This is my second blog post for data management and analytics module.My assignment is to write a blog post about R, a language and environment for statistical computing and graphics.I am totally new to this so please bare with me, I hope it won’t be too boring. The first thing I did is completed Try R course from Code School Try R.I have to be honest it wasn’t too difficult because every time I stuck just clicked on the answer that was already provided at the beginning of each exercises. I know ,this is pretty lazy approach but I knew very little about R and I knew I have to take my time and start learning from the beginning. After I finished the course I started to search online for help. I quickly learned that there are plenty of courses, information and videos online about R .
So here is the completed course that was required by our teacher.
First, let take a look at what is R and what is it used for?
R is a free software environment for statistical computing and graphics. It compiles and runs on a wide variety of UNIX platforms, Windows and MacOS.( https://www.r-project.org) It is a GNU project which is similar to the S language and environment which was developed at Bell Laboratories (formerly AT&T, now Lucent Technologies) by John Chambers and colleagues.R provides a wide variety of statistical (linear and nonlinear modelling, classical statistical tests, time-series analysis, classification, clustering, …) and graphical techniques, and is highly extensible.
The R environment
R is an integrated suite of software facilities for data manipulation, calculation and graphical display. It includes
- an effective data handling and storage facility,
- a suite of operators for calculations on arrays, in particular matrices,
- a large, coherent, integrated collection of intermediate tools for data analysis,
- graphical facilities for data analysis and display either on-screen or on hardcopy, and
- a well-developed, simple and effective programming language which includes conditionals, loops, user-defined recursive functions and input and output facilities.(https://www.r-project.org/about.html)
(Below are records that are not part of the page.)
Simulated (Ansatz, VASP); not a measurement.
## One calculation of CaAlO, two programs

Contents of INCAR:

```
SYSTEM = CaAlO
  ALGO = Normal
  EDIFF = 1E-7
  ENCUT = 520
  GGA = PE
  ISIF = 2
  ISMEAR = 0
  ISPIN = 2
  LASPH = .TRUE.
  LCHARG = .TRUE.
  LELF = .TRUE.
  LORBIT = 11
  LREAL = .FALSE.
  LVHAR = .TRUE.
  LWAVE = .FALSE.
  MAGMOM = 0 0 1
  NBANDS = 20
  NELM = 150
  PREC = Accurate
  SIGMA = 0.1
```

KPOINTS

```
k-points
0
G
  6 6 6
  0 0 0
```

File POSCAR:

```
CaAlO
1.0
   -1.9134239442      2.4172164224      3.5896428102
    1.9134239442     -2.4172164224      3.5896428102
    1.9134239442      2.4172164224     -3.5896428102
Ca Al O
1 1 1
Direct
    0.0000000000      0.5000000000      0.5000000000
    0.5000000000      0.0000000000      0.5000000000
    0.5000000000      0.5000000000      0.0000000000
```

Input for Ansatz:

Back to exploring R in a more practical way.
The first free course I found online was DataCamp.The course is designed for complete beginners from the basics takes you through to advance level and you can do all these in your own peace. I decided to give it a go.
As a complete beginner I started with Introduction to R.
Each chapter contains many exercises and the program only allows you to progress to the next level if you manage to answer each exercise correctly. But don ’t worry if you stuck you get help and if you really can ’t finish the exercise you can even get the results. Guilty:(
So in the introduction course I have learned how to use the console as a calculator and how to assign variables. Variables are used to store a value or an object. By calling the name of the variable we can access the value or object that is stored within this variable.
First Chapter was pretty easy ,many more to go.
The rest of the chapters covered Vectors, Matrices, Factors, Data frames, Lists.By the third chapter the difficulty level rise but there is plenty of help if you stuck and if you really can`t finish an exercise you even get the result.Guilty:(
The time estimate to accomplish this course is four hours.I will be honest, I have spent a good six hours to finish it with a few minutes break between each chapter.
How The Titanic Sank
Creating a graph in R
The dataset I chose for this blog is the Titanic Dataset. The script for this exercise is available on https://www.kaggle.com/mrisdal/titanic/exploring-survival-on-the-titanic.
The first thing I did is I installed the library packages than loaded them into RStudio.
I downloaded my sample data in Excel and saved it in my folders in cvs(comma separated values ) format.Using read.cvs command I imported the data into R and loaded into a dataframe.
The result we can work with is shown above ,1309 observations of 12 variables such as Passenger’s name,sex,age,fare,ticket etc.
The relationship between family size and survival
The passengers name variable can be broken down into surname,title and sex.We can use this information to represent families.
After splitting the passenger’s name into new variables,we created a new variable called family size based on number of siblings/spouse(s) and number of children/parents.
Now we can plot the data into a graph to see the relationship between survival and family size.
The red columns represent the people who did not survive and the blue who did survive.So single people survival rate wasn’t so good, families with 2,3 or 4 members had a better chance to survive, and families bigger size than 4 also had little chance to survive.
Survivals by age and gender
First of all, if you were a man, you were outta luck. The overall survival rate for men was 20%. For women, it was 74%, and for children, 52%. Yes, it was indeed “women and children first.”
This last graph explores the significance of age and gender difference in terms of survival.Children and female passengers between the age of 20 and 30 had the highest rate of survival.Man had little chance to survive.
What other ideas/concepts could be represented via R Graphics if you had more time?
If I had more time for this project probably I would have tried to plot data separating gender,age,class and create a graph to see more inside which class,gender and age had the best chance for survival.